McNeur, J., Kozak, M., Ehberger, D., Schoenenberger, N., Tafel, A., Li, A., et al. (2016). A miniaturized electron source based on dielectric laser accelerator operation at higher spatial harmonics and a nanotip photoemitter. JOURNAL OF PHYSICS B-ATOMIC MOLECULAR AND OPTICAL PHYSICS, 49(3): 034006. doi:10.1088/0953-4075/49/3/034006.

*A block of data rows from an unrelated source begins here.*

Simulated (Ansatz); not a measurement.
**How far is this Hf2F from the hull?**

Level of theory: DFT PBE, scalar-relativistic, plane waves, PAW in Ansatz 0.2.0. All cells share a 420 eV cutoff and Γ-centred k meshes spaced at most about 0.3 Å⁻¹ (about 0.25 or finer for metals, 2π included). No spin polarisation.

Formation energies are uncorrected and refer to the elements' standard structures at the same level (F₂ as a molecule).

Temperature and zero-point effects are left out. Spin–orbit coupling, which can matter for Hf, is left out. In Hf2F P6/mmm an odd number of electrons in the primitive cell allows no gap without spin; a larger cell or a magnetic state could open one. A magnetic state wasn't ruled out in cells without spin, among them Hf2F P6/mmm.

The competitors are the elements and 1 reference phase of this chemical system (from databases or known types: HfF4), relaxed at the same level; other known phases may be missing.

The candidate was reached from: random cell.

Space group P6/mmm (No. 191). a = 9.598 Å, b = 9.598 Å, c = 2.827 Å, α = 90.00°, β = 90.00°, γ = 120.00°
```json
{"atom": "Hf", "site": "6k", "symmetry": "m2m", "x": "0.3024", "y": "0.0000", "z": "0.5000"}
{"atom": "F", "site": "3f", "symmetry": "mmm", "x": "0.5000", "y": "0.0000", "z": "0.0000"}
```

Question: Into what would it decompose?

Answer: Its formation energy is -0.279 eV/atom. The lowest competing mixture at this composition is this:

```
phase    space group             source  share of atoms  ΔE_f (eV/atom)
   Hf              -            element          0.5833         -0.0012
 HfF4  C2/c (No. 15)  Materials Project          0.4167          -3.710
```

Cite as: https://hdl.handle.net/11858/00-001M-0000-002D-6309-8

Abstract

Here we propose a miniaturized electron source driven by recent experimental results of laser-triggered electron emission from tungsten nanotips and dielectric laser acceleration of sub relativistic electrons with velocities as low as 5.7 x 10(7)m s(-1) or energies as low as 9.6 keV, less than 20% of the speed of light. The recently observed laser-triggered emission of coherent low-emittance electron pulses from tungsten nanotips naturally lends itself towards incorporation with subrelativistic dielectric laser accelerators (DLAs). These structures have previously been shown to accelerate 28 keV electrons and here we report on the utilization of the 4th and 5th spatial harmonics of near fields in the single grating DLA to achieve acceleration of electrons with kinetic energies of 15.2 and 9.6 keV. We then propose the combination of needle tip emitters with subrelativistic accelerators to form a mm-scale device capable of producing electrons with arbitrary energies.